Show HN: Velocity - Free/Cheaper Linear Clone but with MCP for agents

https://velocity.quest
2•kevinelliott•24m ago•2 comments

Corning Invented a New Fiber-Optic Cable for AI and Landed a $6B Meta Deal [video]

https://www.youtube.com/watch?v=Y3KLbc5DlRs
1•ksec•25m ago•0 comments

Show HN: XAPIs.dev – Twitter API Alternative at 90% Lower Cost

https://xapis.dev
2•nmfccodes•26m ago•1 comments
Open in hackernews

PicoEMP – A low-cost Electromagnetic Fault Injection (EMFI) tool

https://github.com/newaetech/chipshouter-picoemp
56•transpute•7mo ago

Comments

dlcarrier•7mo ago
ESD protection is often overlooked in hobbyist designs. Proper shielding and routing, as well as cheap ESD protection diodes, can make a world of difference, in a products lifetime, especially in applications with inductive loads.
ranger_danger•7mo ago
Let's hope someone doesn't put on a bigger "antenna" on one of these and start frying electronics from a distance.
semi-extrinsic•7mo ago
Inverse square law to the rescue!

Jokes aside, I've always been curious how much you could accomplish in this direction by driving a microwave magnetron into a horn antenna using an old pulse forming network off ebay... Hell, even travelling wave tubes are getting affordable these days.

Kirby64•7mo ago
Even the actual chipshouter isn’t capable of doing that, really. This thing has a puny amount of power in comparison.
tinix•7mo ago
you might be surprised how much you can do with a simple spark gap.
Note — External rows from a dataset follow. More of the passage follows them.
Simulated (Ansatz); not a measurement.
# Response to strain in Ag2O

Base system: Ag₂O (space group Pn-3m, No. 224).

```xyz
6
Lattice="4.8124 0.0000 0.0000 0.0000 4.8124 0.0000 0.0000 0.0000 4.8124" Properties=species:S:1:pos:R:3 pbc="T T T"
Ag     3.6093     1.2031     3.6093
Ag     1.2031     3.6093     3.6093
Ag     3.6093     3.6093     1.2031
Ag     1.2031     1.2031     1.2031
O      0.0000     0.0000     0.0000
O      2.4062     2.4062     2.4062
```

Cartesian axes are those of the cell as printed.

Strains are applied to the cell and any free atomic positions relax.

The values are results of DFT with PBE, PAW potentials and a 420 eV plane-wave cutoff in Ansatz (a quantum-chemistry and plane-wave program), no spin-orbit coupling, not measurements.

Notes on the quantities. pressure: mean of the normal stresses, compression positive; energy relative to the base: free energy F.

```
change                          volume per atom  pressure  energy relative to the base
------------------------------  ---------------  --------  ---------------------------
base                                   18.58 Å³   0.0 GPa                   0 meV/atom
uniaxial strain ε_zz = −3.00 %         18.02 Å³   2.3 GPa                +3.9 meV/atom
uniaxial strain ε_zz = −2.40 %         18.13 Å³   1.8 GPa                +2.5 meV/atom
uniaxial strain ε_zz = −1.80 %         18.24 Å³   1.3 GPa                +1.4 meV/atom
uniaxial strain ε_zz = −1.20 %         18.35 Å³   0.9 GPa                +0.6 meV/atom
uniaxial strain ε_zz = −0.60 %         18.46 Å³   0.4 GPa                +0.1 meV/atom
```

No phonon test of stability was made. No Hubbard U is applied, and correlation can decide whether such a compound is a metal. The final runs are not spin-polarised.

a grill lighter or modified milty zerostat can easily inject faults, albeit more manually and less precision than one of these timed devices. but it's also an order of magnitude or two cheaper...

colechristensen•7mo ago
You can also damage parts with those things just from the EMI they radiate.
mycatisblack•7mo ago
You know those cigarette lighters with an electric spark? Start a download over wifi, press the lighter a number of times in quick succession. Wifi disconnects.
Onavo•7mo ago
The first radios were spark gap transmitters (see Hertz's famous experiment). Though to be clear, Hertz's experiment was rather unconventional as the spark gap served as both the transmitting antenna (albeit a fairly noisy one) and also as a switch. Subsequent designs utilize the spark gap only as a high voltage switch. In modern tank circuits, this "switch" is replaced with a solid state transistor (or similar type of devices).

Modern plasma antennas are much more advanced than the traditional spark gaps.

https://en.m.wikipedia.org/wiki/Plasma_antenna

amelius•7mo ago
Would this pass EMC certification?
fxtentacle•7mo ago
Are there any affordable open source projects in the opposite direction?

I’ve built a rather complex robot with Nema steppers. Now something is messing with the control board and causing the CPU to glitch. Physically apart from the robot, the CPU board works fine for weeks. It also has a completely separate power circuit with optocouplers. So my guess is that it might be the power supply or one of the motors emitting electromagnetic interference. But how would I measure that?

colechristensen•7mo ago
First step is an oscilloscope so you can actually look at what's happening on data lines.
fxtentacle•7mo ago
I have one and the power supply lines (to the glitching CPU) seem stable with minimal noise. The CPU-integrated USB2 PHY also retains its connection even during the CPU glitch. A connected Linux workstation will not log any USB connection or disconnection events. And a CDC serial connection will remain open. The power levels to the stepper driver chips also remain stable during the glitch.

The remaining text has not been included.